Estimating Resource Costs of Executing Data-Intensive Workloads in Public Clouds
The promise of “infinite” resources given by the cloud computing paradigm has led to recent interest in exploiting clouds for large-scale data-intensive computing. In this paper, we present an analytical model to estimate the resource costs for executing data-intensive workloads in a public cloud. The cost model quantifies the cost-effectiveness of a resource configuration for a given workload with consumer performance requirements expressed as Service Level Agreements (SLAs), and is a key component of a larger framework for resource provisioning in clouds. We instantiate the cost model for the Amazon cloud, and experimentally evaluate the impact of key factors on the accuracy of the model.
We formulate the constructs for modeling the cost of workload execution in a public cloud. We present a cost model for workload execution, and evaluate it in the Amazon cloud. Our cost model is workload aware and provides cost at the granularity of an hour. More importantly, we explore methods for building and instantiating a cost model for workload execution in IaaS-based clouds. These methods are relevant for other IaaS GoGrid or RackSpace. We believe that our cost model provides a basis for modeling dollar-cost for executing any workload type in the Amazon cloud. We anticipate that the users considering clouds for executing their application would find the cost model useful.
Our cost model provides an hourly cost of workload execution, and assumes that the data already exists in the cloud. The experimental evaluation shows that our cost model is a suitable tool for estimating the cost of workload execution for the pay-as-go-scheme in the Amazon clouds.

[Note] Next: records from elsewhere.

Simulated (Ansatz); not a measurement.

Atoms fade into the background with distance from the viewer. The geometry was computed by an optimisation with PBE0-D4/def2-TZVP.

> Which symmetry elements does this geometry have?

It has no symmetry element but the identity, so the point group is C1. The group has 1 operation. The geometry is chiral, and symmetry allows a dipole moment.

We vary the use-cases in the user-controllable variables: (a) workloads, (b) VM types and the (c) SLOs’ specifications. Our evaluation workloads consist of analytical, transactional and mixed types. We consider different workload combinations on different VM types. We also specify SLOs on the transactions and the queries belonging to different tenants. The SLOs vary in their threshold and penalty values. The absoluteaverage error in estimating configuration costs across all experiments is 6.28%, which is about $0.02 of the total measured cost of the configurations on average. With the scarcity of training samples, we are unable to verify the distribution of results and resort to using average as the aggregation method. Therefore, these results must be taken with caution.
The current cost model, while adequate for workload execution in a single zone, needs to be expanded in order to deal with any inter-zone and inter-region communication costs. Also we do not address the cost of maintaining consistency between replicas, leaving it as future work.